The History of the Guest Houses and International Meeting Centres

The image of Germany that foreign guest researchers and their families form during extended research stays in Germany is not only shaped by the success of their research work at German universities and research institutes but also by impressions and experiences gained in everyday life. Here the living situation plays a substantial role. In the early 1960s the Alexander von Humboldt Foundation already recognized the necessity to improve the accommodation facilities for and integration of foreign guest researchers and took appropriate measures.

The establishment of guest houses in the western federal states of Germany

From 1963 to 1973 the Alexander von Humboldt Foundation established 34 guest houses at 28 universities from funds amounting to DM 55 million made available by the Volkswagen Foundation. The new offer of guest apartments was gladly welcomed by foreign guest researchers. However, it turned out soon that with the rising number of foreign guest researchers in Germany the requirement of guest apartments continued to increase. Apart from this, common rooms for the professional and personal exchange of ideas of the foreign guest researchers among each other and with their German colleagues were missing in the guest houses established up to then.

The establishment of international meeting centres in the western federal states of Germany

In 1974, the Volkswagen Foundation granted another DM 65 million to the Alexander von Humboldt Foundation. From these funds and from donations and contributions by third parties the Humboldt Foundation established 28 international meeting centres for scientists and scholars (IBZ) at 27 universities. Apart from the new buildings, which were established, some of the former guest houses were changed into international meeting centres. Unlike the guest houses the IBZ have spacious meeting rooms (seminar-, conference-, reading-rooms etc.) in addition to the guest apartments, which the occupants may use for professional and personal discussions among each other and with their German colleagues as well as for scientific conferences and cultural events. Additionally, many of these houses have common television rooms, hobby rooms and playrooms for children, which are intended to facilitate everyday life of the guest researchers and their families.

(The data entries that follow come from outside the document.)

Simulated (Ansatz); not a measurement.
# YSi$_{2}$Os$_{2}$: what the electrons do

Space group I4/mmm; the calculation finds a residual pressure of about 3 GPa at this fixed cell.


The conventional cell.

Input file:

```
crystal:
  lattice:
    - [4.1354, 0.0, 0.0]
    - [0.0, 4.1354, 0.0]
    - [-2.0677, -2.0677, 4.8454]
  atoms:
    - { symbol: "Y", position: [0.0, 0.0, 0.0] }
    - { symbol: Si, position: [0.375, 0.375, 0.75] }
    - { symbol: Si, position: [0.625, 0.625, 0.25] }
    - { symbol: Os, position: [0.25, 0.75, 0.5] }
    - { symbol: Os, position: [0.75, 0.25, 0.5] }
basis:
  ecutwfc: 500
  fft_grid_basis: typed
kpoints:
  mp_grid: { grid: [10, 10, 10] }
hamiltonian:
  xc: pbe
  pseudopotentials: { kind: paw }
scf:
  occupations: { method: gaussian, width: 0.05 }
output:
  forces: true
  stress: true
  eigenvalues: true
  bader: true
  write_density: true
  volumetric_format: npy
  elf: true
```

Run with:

The establishment of international meeting centres in the eastern federal states of Germany

After the fall of the Berlin wall the Alexander von Humboldt Foundation accepted the new challenge to create appropriate accommodation for foreign guest researchers in the eastern federal states of Germany. The Federation and the Federal States made available approximately DM 70 million from the University Renewal Programme ("Hochschulerneuerungsprogramm" HEP) for this new task. Further DM 12 million were contributed by third parties. From 1997 to 2000, with these funds 13 further IBZ were established at 12 East German university locations.

Usually, the guest houses and IBZ are centrally located so that not only the research institutes but also schools, kindergartens and shopping facilities can be reached easily. In many guest houses a direct contact person is in charge of the questions, problems and worries of the foreign guests. The individual assistance facilitates not only the acclimatisation to the new environment but also to German everyday life.